Republicans from Capitol Hill to the presidential campaign trail focused particularly on a requirement in Obama's health care law for some religious employers to pay for birth control. Obama then adjusted that policy by instead directing insurance companies to pay for birth control - and Democrats are running with a message that Republicans want to upend long-established rights for women.
"Women are used to making decisions and running their lives," said Linda Young, president of the National Women's Political Caucus, which favors abortion rights. "To hear their right to contraception questioned in 2012 is shocking, and it's gotten a lot of people's attention."
Republicans say the economy will again overtake that discussion and it will be clear the GOP offers families more once Republicans choose a nominee, turn their fire from each other to Obama and make their case on issues such as gas prices and the deficit.
"The economic indicators, we have to admit, are very slowly improving, and that is something that has always affected the female vote," said Rae Lynne Chornenky, president of the National Federation of Republican Women. "Until we get a candidate I don't think the full story can be told."
"People in both political parties are keeping this (cultural narrative) alive because they're trying to excite their bases," said Republican Brian Flaherty, who served as a Connecticut legislator for 15 years. "You can afford to have this attention in February on" reproductive issues.

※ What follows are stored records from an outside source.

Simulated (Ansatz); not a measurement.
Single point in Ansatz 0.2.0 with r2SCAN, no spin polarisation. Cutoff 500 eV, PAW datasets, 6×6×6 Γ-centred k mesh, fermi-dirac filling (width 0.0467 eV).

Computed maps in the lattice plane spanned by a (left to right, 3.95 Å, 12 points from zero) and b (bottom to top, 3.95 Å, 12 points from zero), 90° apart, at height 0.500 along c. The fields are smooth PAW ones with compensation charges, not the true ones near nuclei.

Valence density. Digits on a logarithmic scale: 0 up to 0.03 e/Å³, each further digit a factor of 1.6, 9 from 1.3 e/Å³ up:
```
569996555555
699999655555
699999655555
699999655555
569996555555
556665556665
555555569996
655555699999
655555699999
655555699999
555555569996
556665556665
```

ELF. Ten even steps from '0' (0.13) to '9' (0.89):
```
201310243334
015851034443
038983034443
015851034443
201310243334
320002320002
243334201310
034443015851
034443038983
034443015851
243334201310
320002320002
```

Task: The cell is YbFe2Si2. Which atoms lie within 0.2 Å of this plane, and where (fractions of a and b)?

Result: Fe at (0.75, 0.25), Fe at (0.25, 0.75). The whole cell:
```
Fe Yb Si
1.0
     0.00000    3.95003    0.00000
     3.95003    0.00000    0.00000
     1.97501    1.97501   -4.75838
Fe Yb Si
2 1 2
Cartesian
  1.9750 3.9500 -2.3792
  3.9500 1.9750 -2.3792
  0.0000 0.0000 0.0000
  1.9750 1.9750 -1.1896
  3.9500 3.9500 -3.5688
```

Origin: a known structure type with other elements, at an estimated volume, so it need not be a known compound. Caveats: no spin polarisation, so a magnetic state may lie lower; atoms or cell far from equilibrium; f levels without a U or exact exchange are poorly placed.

An AP-GfK poll conducted Feb. 16-20 showed that on overall approval Obama has gained 10 percentage points among women since December, from 43 percent to 53 percent, even though his administration seemed to stumble over whether religious employers should be forced to pay for contraception.
Women also are the reason behind Obama's lead over Republican hopefuls Mitt Romney and Rick Santorum: In one-on-one matchups, Obama beats Romney 54 percent to 41 percent and tops Santorum 56 percent to 40 percent among women, but virtually ties each Republican among men. Women are Obama's to lose: They are more apt to identify with Democrats and give that party higher favorability than are men.
Over time, there hasn't been much shift in women's views of the Democratic Party, but views of the GOP have become more polarized since the AP last asked about the issue in January 2011. Thirty-nine percent of Republican women hold a "very favorable" view of the party, compared with 27 percent a year ago. At the same time, 57 percent of Democratic women now give the GOP a deeply unfavorable rating, the first time that figure has topped 50 percent.
Republicans insist their objections to Obama's policy on birth control coverage are about government infringing on the freedom of religion, not about contraception, which is supported by a broad majority of Americans.
But Santorum also says, as he has for years, that contraception conflicts with his Roman Catholic beliefs.
"Well, I'm a Roman Catholic, too," said Speyerer. She recalls that in 1940s New Orleans, where she was born and married, it was illegal to publish anything about birth control, "and I don't want to see that happen again."
Democrats already have sought to capitalize on that sentiment, holding a faux hearing last week with a single woman denied the chance to testify about contraception to a Republican-controlled House committee.
There will be more of that this week. Senate Democrats have agreed to debate a measure by Republican Sen. Roy Blunt of Missouri that would allow health plans to deny coverage for any service that violates the sponsor's beliefs. And on Thursday, a coalition of women's groups called HERvotes is holding a news conference in Washington to protest the renewed questioning of long-established rights for women.
The AP-GfK poll was conducted Feb. 16-20 by GfK Roper Public Affairs and Corporate Communications. It involved landline and cellphone interviews with 1,000 adults, including 485 women. Results from the full sample have a margin of sampling error of 4 percentage points. Among women, the margin of error is 6 points.